In short: wavelets and relatives are pretty good at compacting a sufficiently large class of regular-enough and useful signals and images. What follows are signal properties (and corresponding wavelet features) that make wavelets good (not best) candidates for lossy compression:
- piecewise-smooth (vanishing moments, or cancellation of low-order polynomials)
- edges or jumps (gradient-like or Laplacian behavior of wavelets)
- localized oscillations (zero-average and wiggling wavelet shape)
- noise or spurious events (orthogonality and sparsity enhancement)
As said by @hops, the efficiency of wavelets for compression depends of the good matching of a signal class and the chosen wavelets.
Let us restrict here to non-redundant discrete transformations: discrete Fourier and discrete wavelets. Both are orthogonal, or close enough (bio-orthogonal wavelets) to skip the distinction.
So both, when transform coefficients are discarded, are least-squares approximations. But least-squares are not the best metric for compression: if you double the amplitude of a sample, the energy is multiplied by $4$, but it only adds one bit to the stored data, in a $\log_2$ reasoning.
In a way, a transform will help compression if it reduces the logarithmic cost or bit-budget of a discrete signal; hence, if the coefficients have a power law $1/c^{\beta}$ that decreases fast enough (the highest the $\beta$, the better).

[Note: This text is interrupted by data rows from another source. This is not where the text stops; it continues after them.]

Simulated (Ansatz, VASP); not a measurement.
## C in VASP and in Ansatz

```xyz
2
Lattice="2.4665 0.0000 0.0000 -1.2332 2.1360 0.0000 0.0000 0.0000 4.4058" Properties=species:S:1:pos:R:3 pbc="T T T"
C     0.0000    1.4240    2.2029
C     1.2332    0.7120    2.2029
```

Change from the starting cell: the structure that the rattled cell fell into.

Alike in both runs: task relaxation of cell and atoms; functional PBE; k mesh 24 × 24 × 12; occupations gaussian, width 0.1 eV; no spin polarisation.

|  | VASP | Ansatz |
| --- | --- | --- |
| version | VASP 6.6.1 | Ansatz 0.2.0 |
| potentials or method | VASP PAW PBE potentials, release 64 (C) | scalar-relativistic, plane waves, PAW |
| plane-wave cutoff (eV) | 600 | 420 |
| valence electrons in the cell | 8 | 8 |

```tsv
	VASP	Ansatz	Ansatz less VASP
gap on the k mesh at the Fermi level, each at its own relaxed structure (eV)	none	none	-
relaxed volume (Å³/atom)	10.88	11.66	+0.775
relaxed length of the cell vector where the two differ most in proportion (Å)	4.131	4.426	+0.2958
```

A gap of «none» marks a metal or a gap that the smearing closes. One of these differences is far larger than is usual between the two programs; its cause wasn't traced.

This feature is often called the compressibility of signals. It can be assessed empirically, but also theoretically based on complicated functional analysis (Besov, Sobolev spaces).
However, consider the useful class of $C^\alpha$ piecewise regular signals, $\alpha \ge 1$. They are locally smooth, with jumps (edges). Taking the largest $M$ coefficients for compression (or nonlinear approximation), the mean squared error for the Fourier basis will asymptotically decrease in $1/M$ for Fourier (because of Gibbs ringing). While wavelet approximations can decrease as $1/M^{-2\alpha}$. The smoother the signal, the better the wavelet compressibility. In other words, Fourier cannot use the regularity of the signal.
In practice, this is not so simple. The complex aspect of Fourier is somewhat difficult to handle. Quantization should be taken into account. The storage of the highest coefficients location costs too. Perceptual distortion should play a role, at least for lossy compression.
So at low compression rates, local Fourier decompositions like the JPEG DCT can perform as well as wavelets, since asymptotic proofs do not apply. Indeed, local cosine bases, lapped orthogonal transforms that bridge the gap between Fourier and standard wavelets perform well too, and they are used in the MP3 standard (MDCT). For images, the 2D aspect renders separable wavelets less efficient than in 1D.
For strict lossless compression through, (wavelet) transforms are not the state-of-the-art yet.